I always do what I say I won’t do. If I say I’m keeping a vow to not eat chocolate, say, just as an example (what a horrifying example!), be assured that I will eat a bite of chocolate within four to six hours of making the vow, and I will feel guilty for an instant and then I will love it and be thrilled at the idea of breaking the rules and feel no more guilt, none at all.
I am now at the writers colony, where I said I wouldn’t blog. But maybe I can tell you random things focused solely on me and my state of mind because I like saying I’m not going to do something and then doing it anyway.
Here’s what I’ve found so far:
Already in my first week, I’ve had two distinct and exciting ideas for my writing that I wouldn’t have had otherwise. If I hadn’t been here, I wouldn’t have discovered these two sparks, as they are directly related to this place and this moment and this space around me. I got a shiver just thinking of them now.
I love not having constant internet access. I’m writing this post offline in fact, and I’ll have to carry my laptop to a place where I will be able to upload it, and I may get to that today or tomorrow or the next day, so the instantaneous feeling of writing this will be lost, and I guess it’s possible that I may write it and not post it at all.
I have trouble sleeping when it’s too quiet. Also, related: Closets in old houses are very, very long—have you noticed? Closets have the feel of tunnels, shrinking smaller and smaller the farther back they go in, and in daylight they look like ordinary closets, but in nighttime they seem to expand into new dimensions, and their doors must be closed while you’re sleeping. I knew this as a child, but I’ve just relearned it now.
Writing longhand in a notebook while sitting on a shady spot in the grass of a completely empty patch of lawn can be magical. Even if you always use a laptop and have forgotten your grade-school cursive, try it. Take a notebook. Consider a mechanical pencil—it makes a satisfying scratching sound, and you can erase. Find a place where you can’t see anyone. Put your jacket down on the grass and stretch out. Put pencil to paper. Feel the wind on your face. See what comes.
Boys and Mochas
I miss E. I miss mochas. I miss E more than I miss mochas, exponentially more. But I do wonder if Think Coffee has noticed me gone. Are they worried? Do they wonder if I’ve been kidnapped? I don’t know if Think misses me, but I know E does.
I was able to fit eight books into my suitcase and wish I’d stuffed in a few more. It’s only the end of the first week and I’ve already read four.

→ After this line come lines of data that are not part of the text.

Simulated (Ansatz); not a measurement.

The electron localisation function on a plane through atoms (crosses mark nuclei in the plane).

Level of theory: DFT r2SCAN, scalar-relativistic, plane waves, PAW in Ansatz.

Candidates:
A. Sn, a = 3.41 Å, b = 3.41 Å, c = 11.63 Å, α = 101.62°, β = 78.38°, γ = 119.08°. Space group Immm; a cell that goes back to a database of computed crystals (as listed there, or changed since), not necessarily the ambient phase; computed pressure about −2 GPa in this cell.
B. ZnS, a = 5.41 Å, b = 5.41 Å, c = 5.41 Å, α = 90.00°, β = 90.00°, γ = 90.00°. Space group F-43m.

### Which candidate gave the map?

I am not used to writing alone. It’s always said that writing is a solitary occupation, but I’ve realized that I am never alone by myself when I write. There are people all around me in the café, and there are people all around me in my writing spot, and that feeds me somehow, the knowledge that there are people and they’ll know if I’m not working. I never write in a room alone with the door closed, where no one can see if I’m working or not. But I am now. Imagine the freedom of that after never having it, never. Imagine looking around and seeing no one. Imagine typing and having no one hear you tap those keys. No one can see me doing it, but I’m working, I am, I can’t help it. That’s why I’m here.